Revisiting the Linux Score Distribution
A while back, we showed what the score distributions were for base installs of three major platforms. Here, we're going to compare that base install view of Linux with the score distribution for a custom, hardened instance of Linux. To refresh memories, here was the original Linux distribution:
And here is the score distribution for our customized, hardened version of Linux:
There are no longer any negative scores, and the overall score distribution has greatly improved. These numbers can be compared directly, because they're both from environments with the same set of possible safety features, and all features are weighted the same.
As we saw with Windows, you can tell from the histogram of the hardened Linux instance that the build practices were more uniform because the binaries are much more clustered than before. This customization largely consisted of re-compiling all of the binaries with all possible application armoring features enabled to reasonable degrees. Bad functions or programming errors in the source code were not addressed, because the source code was not changed, but all available safety features are now being applied across the board. It should be noted that this hardened Linux build still lacks certain Kernel safety features (e.g. not all of the PAX/GRSec Kernel mods were enabled) as some would have interfered with necessary operations. This is just a reasonably hardened, but entirely usable Linux instance.
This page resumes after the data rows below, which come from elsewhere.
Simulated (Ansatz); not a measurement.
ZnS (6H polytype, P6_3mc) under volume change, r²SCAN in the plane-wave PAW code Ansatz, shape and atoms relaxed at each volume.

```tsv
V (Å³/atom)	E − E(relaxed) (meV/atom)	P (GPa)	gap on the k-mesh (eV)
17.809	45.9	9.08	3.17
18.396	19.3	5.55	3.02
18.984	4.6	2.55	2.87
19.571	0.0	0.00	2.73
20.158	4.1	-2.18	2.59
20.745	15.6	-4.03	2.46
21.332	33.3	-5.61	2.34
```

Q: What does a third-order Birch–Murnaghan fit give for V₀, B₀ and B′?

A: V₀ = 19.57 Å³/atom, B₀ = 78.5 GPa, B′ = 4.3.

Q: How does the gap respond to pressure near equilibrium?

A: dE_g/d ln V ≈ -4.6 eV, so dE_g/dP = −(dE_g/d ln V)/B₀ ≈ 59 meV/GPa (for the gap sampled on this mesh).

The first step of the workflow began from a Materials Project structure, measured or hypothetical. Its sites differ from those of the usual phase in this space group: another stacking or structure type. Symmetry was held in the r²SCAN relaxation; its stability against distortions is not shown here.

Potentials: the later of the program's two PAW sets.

The ability to easily customize and harden the default distribution of Open Source Operating Systems should be a big draw for organizations that want to improve their security stance. With closed source software, the consumer has to hope that the vendor in question knows what they're doing when it comes to build environment and settings (Microsoft Windows 10 did well in this regard when compared with default OS X and Linux builds). The results usually end up being mixed and somewhat mediocre. The off the shelf quality of open source build practices isn't much better, as shown by the distribution for Ubuntu above, but then at least the consumer can redo it on their own and know it was done right. This sort of customization may be out of scope for many smaller businesses, unless they are security conscious and technically capable. It is, however, a completely reasonable behavior for larger organizations. So, why is it that most large corporations are not engaging in this security practice? After all, doing this measurably increases the difficulty and cost for an adversary to exploit the more uniform (hardened) environment.
We believe that there are two major contributing factors that prevent organizations from engaging in the practice of customizing and hardening their builds of open source distributions. First, of course, they might not know or think to do so. After all, there is a lot of ignorance and learned helplessness out there, and consumers of all types and sizes have been conditioned to just accept the software they are given, and not think of tinkering or customizing it for their needs.
Second, though, most corporations do not have any significant incentive to engage in this practice. It might improve their security, but it is viewed as a cost in the short term to put in the effort. If the weaker security stance results in a breach, well, that is why they have insurance... right?
This wouldn't fly for most other types of risk management. High value insurance policies can get pretty specific about what actions and levels of effort need to be taken by the insured to protect their property and prevent loss or damage. The insurance company knows, for example, the TL-ratings for the safes used in high-value environments. If the safe's rating says that it should last for about 30 minutes (TL-30) against common attacks, then the policy may require that a security guard pass by at least every 25 minutes.
This sort of system incentivizes companies to protect themselves as much as reasonably possible. It is one of the reasons why large organizations also have large physical security infrastructures that are customized for their business and environment. A large multinational corporation doesn't just put a "Secured by ___ Home Security" sticker in their window and call it a day. But, when it comes to cyber security practices, many corporations are frequently doing the equivalent, because cyber insurance policies are not requiring that they do more.
With these measurements and analytics, and the more detailed static, dynamic, and predictive ones to come, we hope to help address this issue.